Of course, there is not just one answer. There is a huge difference between driving a sport coupé, just you and your partner, or driving a spider and enjoy the sun and the fresh air, or, again, driving a four-wheeled sitting room with high driving position and large windows….in company of your family, mother-in-law and dog included.

Roughly speaking it is the same difference as travelling (or better, sailing) on a catamaran or on a monohull. Indeed the comparison is not particularly fanciful as the difference between a coupé and a SUV is similar to that between a monohull for sport cruises and a catamaran. If we assume the validity of this parallel, a catamaran represents – as well as a SUV – the quintessence of comfort, and, dare I say, of “visibility” both in a roadstead and in port.

In this article the issue will be dealt with neither as a list of “pros and cons” between the two choices nor trying to find a definitive answer to the long-standing question, which one of the two is the best one. Conversely, just a description of the characteristics of the two types of boat will be made. The task to “pigeonhole” your needs and tastes up to the autonomous decision of which boat best suits your requirements, is left to you.

What differs a catamaran from a monohull

Let’s start by considering what mainly differs there two types of boats.

From the first vast difference – i.e. one is a mono hull and the other a double hull –  it derives that “classical” boats have “weight stability” while catamarans have “shape stability”.

Without going in deeper technical details or ship geometry treaties, it may be said that shape stability (that of double hulls) makes the boat “fixed” in water almost without heeling. Displacement is highly reduced and draught restricted. However, a boat like this is more exposed to rough sea conditions on quarter and aft and it may tend to swamp with rather unpleasant consequences.

This is why the navigation conditions that best suit catamarans are found in relatively calm seas such as the Mediterranean Sea and the Caribbean Sea. However, personally, if I had to cross the Atlantic or sail the Northern Sea, I would choose a sturdy sloop-rigged monohull.

Some false myths must be dispelled as in the last 10-15 years catamarans’ design and construction have taken a considerable leap forward. It’s the same as what happened with the old “off-road vehicles” now turned into modern SUVs, which can now match a top-of-the-range sedan or a purebred sports car in terms of sportiness and comfort.

There still are, of course, the intrinsic sailing restrictions of this type of boat. The first and the most obvious is its real difficulty to beat up the wind successfully as windward angles don’t exceed 55° – 60° at best.

While its multi-hull shape ensures – as mentioned before – a truly exceptional stability, no heeling and no keel are actually the factors preventing a catamaran to beat up the wind. So, if you wish to “ride” windward at 20 knots and head rough sea there is nothing but sailing on a sloop-rigged monohull able to enhance the Venturi effect, which forms the basis of close-hauled sailing.

 

Sailing a monohull is substantially different from sailing a catamaran: the former is sporty while the latter is more calm. Moreover, some adjustment when manoeuvring a catamaran is required as its lightness and reduced draught make the boat respond “sharply”, especially when tacking and gybing. Added to this, to reef the mainsail, which is really complicated when running free leg, is particularly difficult.

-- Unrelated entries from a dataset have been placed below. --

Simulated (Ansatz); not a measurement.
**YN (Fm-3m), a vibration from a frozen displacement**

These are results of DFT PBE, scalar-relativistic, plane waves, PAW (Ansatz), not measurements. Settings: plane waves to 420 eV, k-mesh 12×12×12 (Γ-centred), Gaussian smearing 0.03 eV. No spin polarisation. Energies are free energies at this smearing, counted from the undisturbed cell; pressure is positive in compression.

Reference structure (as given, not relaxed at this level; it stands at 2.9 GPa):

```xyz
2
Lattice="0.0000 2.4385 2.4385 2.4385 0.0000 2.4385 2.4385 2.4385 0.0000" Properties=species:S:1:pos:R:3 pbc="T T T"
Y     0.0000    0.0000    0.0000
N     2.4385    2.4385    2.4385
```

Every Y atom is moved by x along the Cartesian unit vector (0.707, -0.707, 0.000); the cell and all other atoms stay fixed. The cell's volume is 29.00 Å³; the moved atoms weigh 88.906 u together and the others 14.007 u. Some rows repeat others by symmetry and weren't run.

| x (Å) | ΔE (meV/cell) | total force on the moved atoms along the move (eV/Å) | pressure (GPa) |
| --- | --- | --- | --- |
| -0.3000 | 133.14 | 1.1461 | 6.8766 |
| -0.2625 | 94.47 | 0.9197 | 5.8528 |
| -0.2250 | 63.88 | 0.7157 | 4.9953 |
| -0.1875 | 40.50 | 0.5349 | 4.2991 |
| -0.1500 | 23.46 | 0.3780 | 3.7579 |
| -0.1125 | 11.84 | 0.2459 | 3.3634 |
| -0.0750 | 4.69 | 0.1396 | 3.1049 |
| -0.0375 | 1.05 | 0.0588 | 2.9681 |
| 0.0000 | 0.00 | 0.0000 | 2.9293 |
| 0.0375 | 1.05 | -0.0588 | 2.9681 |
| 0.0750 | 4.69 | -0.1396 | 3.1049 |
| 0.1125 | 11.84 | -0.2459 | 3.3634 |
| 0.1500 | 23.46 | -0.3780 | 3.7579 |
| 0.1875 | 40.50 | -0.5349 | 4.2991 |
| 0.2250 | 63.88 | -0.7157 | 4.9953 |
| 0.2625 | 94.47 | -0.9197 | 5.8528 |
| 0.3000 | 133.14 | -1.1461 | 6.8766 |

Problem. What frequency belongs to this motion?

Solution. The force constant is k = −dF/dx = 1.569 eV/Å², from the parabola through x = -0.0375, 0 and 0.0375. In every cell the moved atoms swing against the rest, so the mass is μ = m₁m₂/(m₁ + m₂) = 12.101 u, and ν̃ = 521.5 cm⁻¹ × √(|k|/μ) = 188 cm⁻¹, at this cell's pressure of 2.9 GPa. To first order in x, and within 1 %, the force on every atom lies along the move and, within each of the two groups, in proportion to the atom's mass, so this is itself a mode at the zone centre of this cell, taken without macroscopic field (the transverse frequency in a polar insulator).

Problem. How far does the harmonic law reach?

A great deal has been said about capsizing as this was a frightening possibility (that occasionally occurred) in ‘80s and ‘90s. Today, however, I believe we can say this problem is now history thanks to the improvement of technical design and the overcoming of structural fragilities and torsion problems. Swamping hazard, which sailors are so much concerned about when running free leg and with rough sea, has been significantly reduced.

Today, just a little attention and adaptation to a cruising catamaran sailing peculiarities is what is required to safely sail on the Mediterranean even under quite adverse weather conditions.

Monohulls take their revenge when we talk about port manoeuvrability. This is because, despite its being provided with double motor and two-blade rudder, catamaran manoeuvrability in port reduced spaces is limited. Its bulky dimensions and the sail effect on large surfaces make stern mooring particularly challenging especially with strong breeze. Moreover, it should be added that port facilities are less likely to moor multihulls of a certain size and, when they do, mooring costs are, understandably, much higher than those asked to moor a “traditional” boat.

But, definitely, a catamaran shows its full capabilities on a roadstead. Rolling is practically non-existent if compared to a monohull and passengers experience the comfort of a true floating villa. Pros of a catamaran on a roadstead are undoubtedly low draught and drift-free, allowing multi-hulls to approach the coast much more safely.

We come back to port manoeuvrability to underline – and partially contradict what is stated above – that in a catamaran the propeller evolutionary effect tends to zero. So, thanks to its double motor and two-blade rudder and to their mutual position, this manoeuvre is, all in all, demanding yet precise.

Deck layout and rigging are essentially different: catamarans are equipped with a roached mainsail and a very high boom. The mainsail main traveller is almost always installed on the roll bar and in the large majority of the cases the jib is self-tacking. Sails can be only partially trimmed and the mast is only slightly adjusted.

This leads (and forces) to a smooth sailing requiring – and this is an undisputed advantage – a very reduced crew.

On the contrary, monohulls – even in cruise versions –  show a traditional and sporty rigging, which on the one hand requires a more numerous and maybe little more experienced crew, and on the other satisfies even the most passionate racers. To this purpose, it is worth noting that a fast monohull cruiser with a good set of sails and a close-knit crew can achieve really good results in a zonal championship, ORC class, to which catamarans cannot take part.

And now, “to play it safe”, let’s talk about catamaran liveability, which is second to none. Any catamaran layout has plenty of internal and external room and a sense of space you cannot find in even bigger boats. The large living area – dinette – the kitchen and the berths located in the sidewalls ensure comfort and some privacy to the guests. Bigger layouts include a flying bridge with operating station and, often, a sundeck.

It appears that catamarans win hands-down as for room access (you don’t need to go “below”-deck), brightness of the environment (thanks to midships strip windows) and the use of external spaces.

And finally let’s compare costs. First of all, as we all know, it is indisputable that buying and maintaining a boat is very expensive. And that’s it.

Take this for granted, we cannot help but notice that the costs of a catamaran are significantly higher in every respect: purchase, double maintenance for hulls and motors, haulage (ask and you’ll see), fixed mooring place and mooring place in transit during the cruise. In conclusion, a bloodbath!

So, game over? Maybe not!

You don’t have to fall in a quite common misunderstanding: in my opinion to compare these two vessels based on LOA necessarily produces an unreliable result.

A better point of comparison is to try to build a parameter based on boat comfort. There is no doubt that a 40-foot catamaran can be compared to a 55-foot boat. Now the comparison will be much more truthful and there may be even some surprises in store!

Well, in this article much has been talked about the different peculiarities of catamarans and monohulls to prove that a choice can only be based on the comfort they offer and the sailing you want to experience.

Just as we cannot say whether a coupé is better than a SUV, we cannot say which one of these two beautiful vessels is the best….and the choice is up to you!